MJ Eckhouse, March 13, 2020
Columbus, OH — Earthworks and the Ohio Environmental Council recently recognized the two-year anniversary of the Belmont County Powhatan Point wellpad explosion with a call for federal action on methane rules.
The gas well—owned by XTO, a subsidiary of ExxonMobil—exploded on February 15, 2018 and continued leaking pollution into the air for nearly three weeks. More than 60,000 tons of methane were released into the atmosphere during this time, resulting in one of the largest-ever methane leaks in the country.

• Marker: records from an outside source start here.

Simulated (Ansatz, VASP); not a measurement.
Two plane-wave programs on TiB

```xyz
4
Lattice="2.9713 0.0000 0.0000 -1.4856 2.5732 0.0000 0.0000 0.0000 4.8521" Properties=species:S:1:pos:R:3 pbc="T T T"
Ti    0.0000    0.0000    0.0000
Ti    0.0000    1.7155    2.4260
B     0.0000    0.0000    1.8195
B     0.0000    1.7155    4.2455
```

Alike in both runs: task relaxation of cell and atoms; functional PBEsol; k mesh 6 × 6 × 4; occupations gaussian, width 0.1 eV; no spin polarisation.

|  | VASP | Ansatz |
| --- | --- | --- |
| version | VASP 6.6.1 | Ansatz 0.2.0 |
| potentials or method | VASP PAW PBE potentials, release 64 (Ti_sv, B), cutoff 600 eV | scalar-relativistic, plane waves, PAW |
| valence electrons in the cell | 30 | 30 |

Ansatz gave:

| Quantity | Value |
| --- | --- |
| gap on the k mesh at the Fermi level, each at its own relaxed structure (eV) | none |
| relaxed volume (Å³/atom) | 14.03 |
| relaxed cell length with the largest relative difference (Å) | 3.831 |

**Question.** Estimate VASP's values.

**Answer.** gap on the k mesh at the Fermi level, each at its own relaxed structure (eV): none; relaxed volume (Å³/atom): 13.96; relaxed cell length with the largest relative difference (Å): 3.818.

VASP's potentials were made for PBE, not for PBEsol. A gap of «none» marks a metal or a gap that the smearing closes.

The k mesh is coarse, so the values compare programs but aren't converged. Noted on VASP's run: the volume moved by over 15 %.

Residents up to a mile and a half away could see the initial explosion, which caused the evacuation of 36 homes and about 100 people. After the initial explosion, members of the Earthworks team utilized a specialized optical gas imaging camera to document the air and climate pollution from the broken wellhead. They found that the emissions extended hundreds of feet higher than what the naked eye could see, and traveled miles beyond the site and along adjacent ridges.
“The XTO blowout was the largest release of methane ever in the U.S., and an absolute climate disaster,” said Leann Leiter, Earthworks’ Ohio and Pennsylvania Field Advocate. “But Ohio’s oil and gas industry was contributing to the climate crisis before the Powhatan Point disaster and has added to it every day since. That’s why strong federal protections are critical, especially when state rules are lacking as in Ohio, and why we need to shift away from fossil fuels in favor of clean energy sources as soon as possible.”
In 2016, the Obama administration instituted the New Source Performance Standards for methane, which sought to regulate methane pollution from new and modified sources in the oil and gas industry by requiring leak inspections and repairs. This policy also triggered the obligation to extend methane inspections and repairs to the over 850,000 existing sources across the U.S.
Last year, however, the Trump Administration’s Environmental Protection Agency Administrator Andrew Wheeler proposed to remove methane from the New Source Performance Standards and thereby eliminate federal methane regulation for all 900,000+ oil and gas sites across the country. This would remove federal protections to help prevent dangerous methane leaks and abandon the responsibility solely to states and voluntary company efforts.
“Events like the Powhatan Point wellpad explosion are rare, but very dangerous. Unfortunately, methane emissions from oil and gas operations are not rare,” said Miranda Leppla, vice president of energy policy for the Ohio Environmental Council. “It’s clear that deregulating federal standards to limit methane pollution poses a great risk to Ohio’s communities. As we await the EPA’s finalization of their detrimental methane rule, we continue to thank Senator Sherrod Brown for his leadership and call on Senator Rob Portman to support strong methane standard. Our health and climate depend on it.”
The Ohio Environmental Council (OEC) is the state’s most comprehensive, effective and respected environmental advocate for a healthier, more sustainable Ohio. The OEC develops and ensures the implementation of forward-thinking, science-based, pragmatic solutions to secure healthy air, land and water for all who call Ohio home. Learn more at theoec.org.
Earthworks is a nonprofit organization dedicated to protecting communities and the environment from the adverse impacts of mineral and energy development while promoting sustainable solutions. Learn more at earthworks.org.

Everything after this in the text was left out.